MELBOURNE, Australia (Radio Australia, June 24, 2014) – Papua New Guinea corruption investigator Sam Koim says Australia should take a greater interest in the case against his country's Prime Minister Peter O'Neill.

Mr O'Neill was issued with an arrest warrant last week after an investigation by the now defunct anti-corruption body, Taskforce Sweep, into alleged multi-million dollar payments to a law firm.

O'Neill has denied the charges, claiming they were politically motivated, and responded by disbanding the anti-corruption body as well as sacking the attorney general and deputy police commissioner.

Previously Australian Prime Minister Tony Abbott said the political situation in PNG was an internal matter.

But speaking to the ABC's 730, Mr Koim says Australia should be keeping a close eye on any investigation as a large amount of its taxpayers' money has been used to develop Papua New Guinea.

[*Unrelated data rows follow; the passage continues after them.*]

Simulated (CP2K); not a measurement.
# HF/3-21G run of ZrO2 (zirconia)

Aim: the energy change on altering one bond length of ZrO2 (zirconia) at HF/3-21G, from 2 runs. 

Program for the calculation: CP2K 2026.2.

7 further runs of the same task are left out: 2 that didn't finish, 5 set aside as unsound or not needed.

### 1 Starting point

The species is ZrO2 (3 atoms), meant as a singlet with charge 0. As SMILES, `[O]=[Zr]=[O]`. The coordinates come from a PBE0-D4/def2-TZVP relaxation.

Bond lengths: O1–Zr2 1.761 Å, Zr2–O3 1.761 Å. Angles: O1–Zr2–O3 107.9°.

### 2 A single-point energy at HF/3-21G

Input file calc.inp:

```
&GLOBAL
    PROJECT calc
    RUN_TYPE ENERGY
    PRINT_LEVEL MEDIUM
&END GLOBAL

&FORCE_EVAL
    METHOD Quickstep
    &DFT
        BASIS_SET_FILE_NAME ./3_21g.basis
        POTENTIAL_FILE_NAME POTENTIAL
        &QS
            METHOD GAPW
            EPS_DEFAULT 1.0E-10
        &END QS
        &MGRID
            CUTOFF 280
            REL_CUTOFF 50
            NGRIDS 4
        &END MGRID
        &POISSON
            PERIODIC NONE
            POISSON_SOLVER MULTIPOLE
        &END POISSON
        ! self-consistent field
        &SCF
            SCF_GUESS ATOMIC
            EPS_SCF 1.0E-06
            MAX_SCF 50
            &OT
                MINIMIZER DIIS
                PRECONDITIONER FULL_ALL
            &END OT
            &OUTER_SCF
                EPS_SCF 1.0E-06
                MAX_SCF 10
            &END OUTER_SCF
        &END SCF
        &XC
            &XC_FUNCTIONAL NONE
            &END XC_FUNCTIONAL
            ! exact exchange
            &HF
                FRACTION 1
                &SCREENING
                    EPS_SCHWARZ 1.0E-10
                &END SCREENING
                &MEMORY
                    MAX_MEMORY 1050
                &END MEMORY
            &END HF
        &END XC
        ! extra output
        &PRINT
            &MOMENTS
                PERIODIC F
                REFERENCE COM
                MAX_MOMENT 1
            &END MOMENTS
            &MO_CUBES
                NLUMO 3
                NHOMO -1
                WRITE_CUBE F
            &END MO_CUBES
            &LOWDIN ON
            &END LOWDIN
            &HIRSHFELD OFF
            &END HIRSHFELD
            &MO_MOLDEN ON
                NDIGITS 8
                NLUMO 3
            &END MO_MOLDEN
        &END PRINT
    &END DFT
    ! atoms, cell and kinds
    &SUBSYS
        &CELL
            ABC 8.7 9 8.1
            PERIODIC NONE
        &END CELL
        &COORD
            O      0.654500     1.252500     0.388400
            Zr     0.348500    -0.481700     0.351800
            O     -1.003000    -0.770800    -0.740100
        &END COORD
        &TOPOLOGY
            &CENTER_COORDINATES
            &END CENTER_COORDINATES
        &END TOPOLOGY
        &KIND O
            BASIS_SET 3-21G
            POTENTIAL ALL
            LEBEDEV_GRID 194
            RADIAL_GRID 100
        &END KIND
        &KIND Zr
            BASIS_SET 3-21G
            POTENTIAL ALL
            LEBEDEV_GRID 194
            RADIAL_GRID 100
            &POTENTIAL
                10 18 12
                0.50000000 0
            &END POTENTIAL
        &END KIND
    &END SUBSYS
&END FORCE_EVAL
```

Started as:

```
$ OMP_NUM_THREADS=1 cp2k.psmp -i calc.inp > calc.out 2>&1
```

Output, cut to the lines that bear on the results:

"Australia spends on average about $500 million to Papua New Guinea annually, and part of that money is spent to develop the rule of law in our country," he said.

"Right now what's happening is not a political situation, it is the enforcement of the rule of law.

"The institutions of government are trying to uphold the rule of law and one person is using his position and power to undermine the rule of law."

Koim has flown to Australia to seek the Australian Government's help in pursuing his corruption investigation, which has been curtailed after O'Neill disbanded Taskforce Sweep.

He says the evidence against O'Neill is strong and worth pursuing.

"We basically made an assessment of the case and we found that Mr O'Neill knew that the bills were improper and he dishonestly directed the bills to be paid to a law firm that did not deserve those bills," said Koim

"The evidence was tested and corroborated independently and we reached a firm belief that there is a case."

O'Neill says the letter authorising the payments is a forgery which did not originate from his office.

Koim said the investigation suggests between $20 million and $25 million was paid by PNG's Department of Finance as a result of the directive, with some of the funds making its way to Australian bank accounts.

He says while he's seeking Australia's backing for his investigation, he's not suggesting it should withdraw support for O'Neill.

"The call (on) whether Australia should take an action or not is it's Australia's call," he said.

"I cannot ask the Australian Government or demand Australia to do that.

"But for us, we have a strong case to pursue. It's not only my own ... different authorities are involved in separately reaching one and the same conclusion."